The great KKK-outing of 2015 is still coming.

Michael B. Thomas / AFP via Getty

Did Anonymous really out sitting U.S. senators and mayors of major cities as members of the Ku Klux Klan?

It doesn’t look like it.

But that isn’t a good reason to dismiss #OpKKK/#HoodsOff, the hacking collective’s planned Nov. 5 data dump of the Klan membership. Recent successful hacks of the Canadian government that Anonymous said it orchestrated and a focus on issues of racial justice suggest they very well could deliver on their promise to reveal the information of 1,000 Klansmen — even though the group is in justifiably hot water for Monday’s bungled information drop.
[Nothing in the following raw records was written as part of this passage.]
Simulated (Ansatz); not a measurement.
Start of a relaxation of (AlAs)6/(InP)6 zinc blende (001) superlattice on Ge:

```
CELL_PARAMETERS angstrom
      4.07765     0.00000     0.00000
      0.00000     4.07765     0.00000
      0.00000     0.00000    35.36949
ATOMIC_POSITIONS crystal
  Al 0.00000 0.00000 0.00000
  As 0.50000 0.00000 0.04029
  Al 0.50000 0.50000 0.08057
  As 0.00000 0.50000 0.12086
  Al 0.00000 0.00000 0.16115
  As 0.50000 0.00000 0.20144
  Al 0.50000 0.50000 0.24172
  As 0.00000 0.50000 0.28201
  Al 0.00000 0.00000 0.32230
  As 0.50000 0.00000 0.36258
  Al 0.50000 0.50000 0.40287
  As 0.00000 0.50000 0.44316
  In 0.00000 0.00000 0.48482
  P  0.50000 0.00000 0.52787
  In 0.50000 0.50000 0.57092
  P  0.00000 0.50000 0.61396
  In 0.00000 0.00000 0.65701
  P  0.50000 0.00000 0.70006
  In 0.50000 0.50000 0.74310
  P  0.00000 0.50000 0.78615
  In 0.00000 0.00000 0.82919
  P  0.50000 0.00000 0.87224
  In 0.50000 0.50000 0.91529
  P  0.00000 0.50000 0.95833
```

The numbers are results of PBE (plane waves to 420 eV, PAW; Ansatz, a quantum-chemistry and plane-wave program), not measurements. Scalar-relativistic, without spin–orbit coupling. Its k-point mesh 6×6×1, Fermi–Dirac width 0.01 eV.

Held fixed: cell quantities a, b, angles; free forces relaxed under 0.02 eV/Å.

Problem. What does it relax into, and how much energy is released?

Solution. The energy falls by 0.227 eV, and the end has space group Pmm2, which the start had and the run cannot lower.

The story leading up to this Thursday’s scheduled reveal is this: Early last week, the operators of one #OpKKK-affiliated Twitter account (“Operation KKK”) claimed to have obtained the information of 1,000 Klan members, and said they planned to reveal their identities. That was followed up by two posts that all but declared war on the KKK.

Yesterday, people claiming to be part of #OpKKK appeared to jump the gun, posting a list of elected officials, phone numbers and another identifying information they said belonged to individuals associated with the Klan. Any association with the KKK was quickly debunked by the politicians named, news outlets and others. The Operation KKK account defiantly tweeted that #OpKKK had nothing to do with the release. It seemed #OpKKK was toast before it ever got off the ground.

But experts and recent history indicate that just because a possible lone wolf put something out there ahead of a scheduled dump, that does not mean #OpKKK will flame out.

McGill University anthropologist Gabriella Coleman, who literally wrote the book on Anonymous, spoke with Re/code about the Nov. 5 hack. She pointed to Anonymous’ previous attacks on the Klan and neo-Nazis, last year’s #OpFerguson and recent successful hacks of the Canadian government as examples of where Anonymous is now focusing its efforts.

“I’ve been following reactions on Twitter, and people are excited,” Coleman said. “A lot of people know that racism is such a problem. But one of the problems is that it exists in these kind of invisible social patterns, so when you can find actually concentrated forms of racism in an organization, it’s like ‘Oh, what a relief.’”

Selecting a target like the Klan could work in Anonymous’ favor, because there is probably nothing in American culture that better illustrates a “concentrated form of racism” than the white robes of the Klan. Additionally, the Klan is a weakened organization, whose power has been sapped over the last number of years by changing societal attitudes and constant infighting.

Last year, the Southern Poverty Law Center described the Klan as more focused on spending their “time and energy attacking one another than they do their oft-named enemies,” and that individual “Klaverns'” only growth comes from “absorbing the detritus of other groups.”

Coleman also points out that when Anonymous got involved in Ferguson, someone screwed up and “doxxed” (revealed the personal information of) a St. Louis man who had nothing to do with the death of Michael Brown. Though Anonymous quickly distanced itself from the account that posted the information, the bungled doxxing characterizes the organization’s chaotic decision-making process, which often harms innocent people.

Or as Ahmed Ghappour, a professor at the UC Hastings law school who studies cyber security, put it, “The fact that the lead-up to the dump is so unpredictable is predictable.”

When Coleman and I spoke, before it was clear that the list of names publicized yesterday was inaccurate, she posited that even if the circulated list of politicians was bogus, there was reason to believe the organizers of #OpKKK could have still obtained the names of 1,000 people legitimately associated with the Klan.

“I suspect there are some old-timers involved. In the Canadian government hacks, there were people who’ve been involved since 2010 and 2011,” Coleman said “[Those hacks succeeded] because they were really good organizers, corralled new people, connected warring factions — hypothetically, that could be the same for this as well.”

Still, it’s hard to discern what’s going on behind these scenes, and whether yesterday’s bad dump was the work of a lone operative or the result of some internal power struggle. Coleman says Anonymous has become “much more careful with their security. … It’s harder to know what’s going on.”

“My jaw was dropping this morning. As someone who studies them, it’s really hard to be shocked,” Coleman said. “Holy shit. If they’re right, this is huge. If they’re wrong, it’s huge — they’re going to be massively discredited. One police officer is kind of minimal. This isn’t.”